Padraig O Ceidigh
Perspective: Pádraig Ó Céidigh and the 'Peace' statue, outside the houses of the Oireachtas, the Irish parliament © Donal Moloney

Pádraig Ó Céidigh has a thing about rabbits — the metaphorical kind.

“You cannot chase two of them at once,” he says, while admitting he has spent much of his life and career “chasing absolutely loads — often other people’s as well as my own”.

A serial entrepreneur, politician, solicitor and former teacher, Ó Céidigh is best known as the former owner of Aer Arann, the Irish airline that almost went bust in 2010 amid sky-high fuel costs and following a lengthy price war with Ryanair.

He left in 2012 after helping to steer the business out of examinership — the Irish version of Chapter 11 bankruptcy protection in the US. What followed was an appointment to Ireland’s upper house, the Senate, and a high-profile role leading a committee that reported in April on the emotive issue of whether Irish households should pay for excessive water use. In his spare time, he is buying up nursing homes.

For Ó Céidigh, however, this portfolio of roles represents a significant concentration of focus compared with what he was doing several years ago.

Padraig O Ceidigh
Clear vision: Pádraig Ó Céidigh says the course helped him find new focus © Donal Moloney

A heart attack in 2012, during which he says “my heart stopped and I truly went over to the other side”, was partly the result of overwork. Yet after recovering, he quickly stacked up community and corporate commitments that were “all over the place”, he says, ranging from a job on Ireland’s tourism board to seats on the boards of Ireland’s national sea fishing body and state broadcaster RTE.

He was clocking 90-hour working weeks when salvation came in the unlikely form of yet another job offer — this time to develop a leadership course for YPO, the global chief executives’ association. As was his habit, he said “yes, that would be interesting”, he explains.

To understand what he would need to do, he enrolled on the High Performance Leadership programme at IMD, the Swiss business school. He says the experience, although it lasted just five and a half days, was to change his life.

He gained “a deeper perspective on my life and who I am and what I am about”. The few days were pivotal, Ó Céidigh says, because as a result “I am more focused.”

After the course in 2015, he quit his tourism role, the fishing board, RTE and multiple other commitments. The jobs were too numerous for him to achieve much, he says, adding: “You cannot make a difference if you are chasing too many rabbits.”

When he received a phone call one Friday night last November from Simon Coveney, minister for housing, planning, community and local government, who invited him to chair the Oireachtas (parliament) committee on water charges, he signed up in the knowledge he could “concentrate primarily on this role and do my absolute best to get it right”.
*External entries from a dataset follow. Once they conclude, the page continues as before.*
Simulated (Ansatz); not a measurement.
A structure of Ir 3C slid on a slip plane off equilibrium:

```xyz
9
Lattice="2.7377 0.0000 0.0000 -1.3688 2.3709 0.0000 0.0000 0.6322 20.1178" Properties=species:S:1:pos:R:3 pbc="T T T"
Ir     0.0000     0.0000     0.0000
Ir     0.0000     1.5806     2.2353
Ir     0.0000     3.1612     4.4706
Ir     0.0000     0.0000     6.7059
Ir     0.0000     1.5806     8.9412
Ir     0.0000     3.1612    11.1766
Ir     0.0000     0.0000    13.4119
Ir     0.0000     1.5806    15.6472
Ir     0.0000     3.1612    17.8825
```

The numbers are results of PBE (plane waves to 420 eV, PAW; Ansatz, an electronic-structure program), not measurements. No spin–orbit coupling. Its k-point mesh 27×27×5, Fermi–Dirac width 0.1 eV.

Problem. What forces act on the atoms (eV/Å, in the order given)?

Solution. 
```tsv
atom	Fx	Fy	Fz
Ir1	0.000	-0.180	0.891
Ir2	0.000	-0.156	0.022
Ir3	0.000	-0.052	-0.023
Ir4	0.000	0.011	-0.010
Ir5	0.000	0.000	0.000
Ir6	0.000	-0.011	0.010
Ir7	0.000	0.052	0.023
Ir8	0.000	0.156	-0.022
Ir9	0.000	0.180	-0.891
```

So how did a few days at IMD’s Lausanne campus help the overworked and under-focused Ó Céidigh overhaul his work and personal life? It was due to the elements of “psychotherapy and psychology”, he says. “The IMD course helped me dig deep into myself and ask myself what is important to me and what I want to achieve.”

Garry Cullen, left, managing director, Aer Arann, and Padraig O'Ceidigh, chairman, Aer Arann.
Past life: with Garry Cullen, left, former managing director of Aer Arann © Shane O'Neill

The programme, he explains, was not the usual business school fare of “case studies about Sir Alex Ferguson or Elon Musk”. Ó Céidigh, whose experience bringing Aer Arann back from the brink is in fact a case study for Harvard Business School students, found the IMD experience more about talking than textbooks. “You are your own case study,” he says.

Before the course, he says, he had to identify his three biggest successes in life and his three worst failures. He also had to write out what he perceived as his timeline, recording his major developmental and turning points and how he felt at each.

In Lausanne, small groups of students discussed each other’s timelines. “We broke up into groups of six or seven people with a coach who brings everyone through [each student’s] process,” he says, “in what was basically our own mentoring group where everyone shares their life stories.”

Ó Céidigh, who taught secondary school for 10 years and also practises mindfulness on a daily basis, found the group discussion and introspection enjoyable. More traditional business leaders who spend their time directing and assessing others might find it less easy. “It is a really deep dive into yourself,” he says. “Like throwing off all your clothes and you are there, stark naked, saying ‘what am I made of now and who do I want to be?’”

CV

Current Current chairman of Ireland’s Oireachtas Committee on the Future Funding for Domestic Water. Owner of nursing homes and 100 per cent owner of Aer Arann Islands, a small airline.
Previous founder and chairman, Aer Arann
1994 bought Aer Arann with partner Eugene O’Kelly, funding the purchase by remortgaging his house in Galway, Ireland
1980s retrained as a teacher and taught maths at a Jesuit secondary school in Galway. Then retrained as a solicitor
1979 graduated from university in Galway and joined KPMG

None of this will shock participants, however. IMD’s course brochure says it involves “self-awareness and ‘mind’s eye’ exercises”.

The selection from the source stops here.